Onto this idea of dodging ground wars, do you really think that idiot Blair went into Afghanistan and Iraq with the thinking that they would descend into a counter-insurgency war? All this talk of sitting offshore and not getting involved smells strongly of wishful thinking. Yet somehow people think playing pat-a-cake on the sidelines is going to convert into a magic well of “influence”. We’ve been spending blood and treasure like nobodys business over the last few years, and we can’t even get Barmy Barry and his administration to back us openly over “those Islands”. Why? Because in geopolitics, money talks, as does keeping your backyard sweet. Carriers? Tanks? Planes? Find me a world leader who could really give a f**k and is influenced about such “prestige” things and I’ll show you a man who is leading his country down the garden path. Clue; there aren’t many of them.

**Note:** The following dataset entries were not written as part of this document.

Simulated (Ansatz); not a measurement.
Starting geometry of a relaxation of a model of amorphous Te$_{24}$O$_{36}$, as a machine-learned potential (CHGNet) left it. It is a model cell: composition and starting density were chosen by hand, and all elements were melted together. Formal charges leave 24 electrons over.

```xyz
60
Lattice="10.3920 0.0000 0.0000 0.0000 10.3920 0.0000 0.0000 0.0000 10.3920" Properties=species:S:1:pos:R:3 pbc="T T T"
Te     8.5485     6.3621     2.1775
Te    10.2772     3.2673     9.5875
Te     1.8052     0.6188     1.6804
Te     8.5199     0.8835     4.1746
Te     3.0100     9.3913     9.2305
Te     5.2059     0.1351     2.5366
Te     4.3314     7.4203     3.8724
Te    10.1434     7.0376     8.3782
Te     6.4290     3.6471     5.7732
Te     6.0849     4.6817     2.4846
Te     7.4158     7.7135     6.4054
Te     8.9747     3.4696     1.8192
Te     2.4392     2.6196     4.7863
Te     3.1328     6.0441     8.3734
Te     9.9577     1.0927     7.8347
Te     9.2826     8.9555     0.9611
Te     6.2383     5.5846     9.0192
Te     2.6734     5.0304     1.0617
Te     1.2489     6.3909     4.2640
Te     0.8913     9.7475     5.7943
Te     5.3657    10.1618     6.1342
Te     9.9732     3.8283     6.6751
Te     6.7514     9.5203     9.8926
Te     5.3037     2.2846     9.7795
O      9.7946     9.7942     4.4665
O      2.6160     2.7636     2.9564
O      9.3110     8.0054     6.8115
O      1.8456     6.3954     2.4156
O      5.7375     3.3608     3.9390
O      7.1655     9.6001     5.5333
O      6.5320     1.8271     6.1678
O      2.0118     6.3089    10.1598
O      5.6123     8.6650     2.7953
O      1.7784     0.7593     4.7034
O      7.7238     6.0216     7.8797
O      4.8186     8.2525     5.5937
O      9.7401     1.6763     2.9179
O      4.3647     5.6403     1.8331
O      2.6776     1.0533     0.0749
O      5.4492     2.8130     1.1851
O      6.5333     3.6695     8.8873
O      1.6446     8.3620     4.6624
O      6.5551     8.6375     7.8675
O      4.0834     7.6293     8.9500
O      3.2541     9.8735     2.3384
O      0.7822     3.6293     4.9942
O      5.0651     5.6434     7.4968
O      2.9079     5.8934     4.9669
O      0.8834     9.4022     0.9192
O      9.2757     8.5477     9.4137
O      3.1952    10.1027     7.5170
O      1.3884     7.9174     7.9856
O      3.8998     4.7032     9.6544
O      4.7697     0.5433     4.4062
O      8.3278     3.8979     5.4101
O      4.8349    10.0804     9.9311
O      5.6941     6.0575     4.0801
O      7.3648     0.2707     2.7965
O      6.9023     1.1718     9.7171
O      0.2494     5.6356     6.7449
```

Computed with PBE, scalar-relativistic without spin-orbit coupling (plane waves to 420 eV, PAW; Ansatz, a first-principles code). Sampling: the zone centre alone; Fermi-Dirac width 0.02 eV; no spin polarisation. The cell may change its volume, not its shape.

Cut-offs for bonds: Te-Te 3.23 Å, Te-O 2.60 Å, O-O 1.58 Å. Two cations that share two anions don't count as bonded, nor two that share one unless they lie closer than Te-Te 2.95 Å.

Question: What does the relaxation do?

If you want carriers, tanks, planes etc, then fine buy them. But do it for the right reasons, not because you think the King of Jordan is going to pat you on the back and shout “good form” in Arabic. Because chances are he’ll be more interested in your suit and your car.

July 10, 2013 5:20 pm

@NaB: Hear hear!

Hindsight is a great thing, but actually the more time moves on the more I think the current CVF design is spot on for our needs. It will provide the core of the RN’s multi-functional task force for the next 50 years and will pay back numerous times over when compared to a limited (and misguided in my view) LHD design.

July 10, 2013 5:23 pm

@x I always thought the Genuine knocking of his career choice was about out of order. I felt a bit sorry for him.

July 10, 2013 5:26 pm

” chances are he’ll be more interested in your suit and your car.”

Not if you don’t drive a Porche or Mercedes :P

TD, I think “wrong” isn’t the right term for the requirements, the requirements are pretty much well a trodden over path. What might be a better description would be an “overreach of objectives or purpose that the budget could not support”. Honestly, If the QE-class was filled to capacity with 3 squadrons, it would provide a fairly decent force. The problem was not with the 3 squadron capacity, it was with the fact that the 3 squadrons were cut down to one because of money issues.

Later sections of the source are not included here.